Carbon Transactions – A Primer
GHG emission reduction transactions can be classified as either allowance-based or projectbased
(Capoor and Amborsi, 2006). Both allowance-based and project-based carbon
transactions are measured and traded in standard units representing a quantity of CO2
equivalent (metric tons of CO2 equivalent = MTCO2). The goal of any tradeable permit
program is to allow market forces to efficiently allocate emission mitigation resources so that
the overall emission reduction goal is achieved at the lowest cost. Emission trading programs
allocate benefits to entities that reduce emissions at low cost by allowing them to make
additional emission reductions, thereby gaining emission allowances that they can sell to those
facing high emission reduction costs. Emission trading programs provide a profit incentive to
devise lower cost emission reduction methods and technologies as well as environmentally
sound land use changes that encourage long-term economic efficiency.
Allowance-based carbon transactions (also called emission allowances) are created by a
regulatory or other cap-and-trade body and are initially allocated or auctioned to the user.

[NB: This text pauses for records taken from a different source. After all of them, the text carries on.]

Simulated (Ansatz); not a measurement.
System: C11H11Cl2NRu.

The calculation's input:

Emission allowance transactions are based on the buyer’s direct emissions. Buyers must
reconcile their emissions account at the end of each compliance period through direct and
verified measurements to ensure compliance with their allocated/auctioned emission
allowances.
Project-based carbon transactions (also called emission reduction credits) are created using
methodologies/rules approved by the organization issuing these transactions from a project that
can credibly demonstrate reduction in GHG emissions compared to what would have happened
without the project. Forestry offset projects are one category of projects that can provide
emission reduction credits. Others include projects such as capturing landfill methane,
conservation tillage practices, and alternative energy.
Emission reduction credits should be issued only after their reductions have been verified,
which can then be used to offset direct emissions above an organization’s allocated/auctioned
emission allowances. The purchase or sale of contracts for emission reduction credits typically
carry higher transaction costs and risk than emission allowances. The “quality” of projects for
gaining emission reduction credits is directly related to the credibility of the organization
issuing the credits, the methodologies/rules for establishing baselines and monitoring the
project’s performance, and the requirement for third-party verification. Once emission
reduction credits are issued and used to offset direct emissions, they provide an identical
environmental improvement in reducing GHG emissions as emission allowances.